The technical analysis of commodities typically consists of examining charts that contain market trading information. This can include the volume of trade, past prices and any other phenomena seen in the market. Traders use these figures and mathematical equations to make estimates about the value of a market entity. The figures are constantly updated, usually via computer, so that all decisions that traders make are based on current information. Technical analysis of commodities does not include analysis of factors outside of market activity.
Many traders have access to computer screens that display technical information. Several of these systems are programmed so that they will automatically update when new data is available. This allows traders to make fast decisions with relevant information. Manual systems of tracking and analyzing the information also continue to be popular among traders.
Traders who engage in the technical analysis of commodities tend to believe that any information that is needed to make trading decisions can be found in market activity. They will not use other research or publications such as company earnings reports to make a decision. There is a wide array of charts and equations that can be used for technical analysis of commodities. A trader will use the information that is suited to the nature of the entity, and particularly whether it is a long-term or short-term trade.
At the center of the technical analysis method is the argument that the beliefs and fears of the traders themselves often drive the market. This is why outside elements are considered to be irrelevant in forecasting market activity. There have been some arguments that the market and traders are too unpredictable for this system to work consistently.

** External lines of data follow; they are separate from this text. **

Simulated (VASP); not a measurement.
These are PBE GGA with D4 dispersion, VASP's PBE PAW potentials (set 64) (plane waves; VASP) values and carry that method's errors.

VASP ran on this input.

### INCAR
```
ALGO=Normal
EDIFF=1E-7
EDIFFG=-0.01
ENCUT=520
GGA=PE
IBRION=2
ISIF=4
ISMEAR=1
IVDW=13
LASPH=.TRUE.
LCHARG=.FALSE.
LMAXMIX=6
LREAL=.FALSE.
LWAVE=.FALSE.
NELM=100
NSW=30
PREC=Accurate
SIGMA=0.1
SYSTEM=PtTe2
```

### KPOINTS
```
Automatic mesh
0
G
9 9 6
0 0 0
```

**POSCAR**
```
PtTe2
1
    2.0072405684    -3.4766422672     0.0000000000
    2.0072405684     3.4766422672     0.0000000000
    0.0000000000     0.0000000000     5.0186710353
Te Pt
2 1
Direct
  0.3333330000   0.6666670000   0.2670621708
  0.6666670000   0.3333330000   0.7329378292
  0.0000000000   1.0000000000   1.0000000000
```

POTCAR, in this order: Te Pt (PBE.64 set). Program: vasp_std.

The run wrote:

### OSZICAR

The other common method of analyzing commodities is fundamental market analysis. Rather than relying on market statistics, it is a thorough analysis of all the major factors that affect the value of a security or stock. This method includes in depth research of thing such as the attributes and assets of the company as well as overall market conditions.
Technical analysis of commodities is a common choice of individual traders. This is primarily because they do not have the resources of the larger firms that make more complex fundamental market analyses. The system has been in use for several centuries. Some of the earliest uses of the discipline were in the Netherlands during the 17th century and in Japan during the 18th century.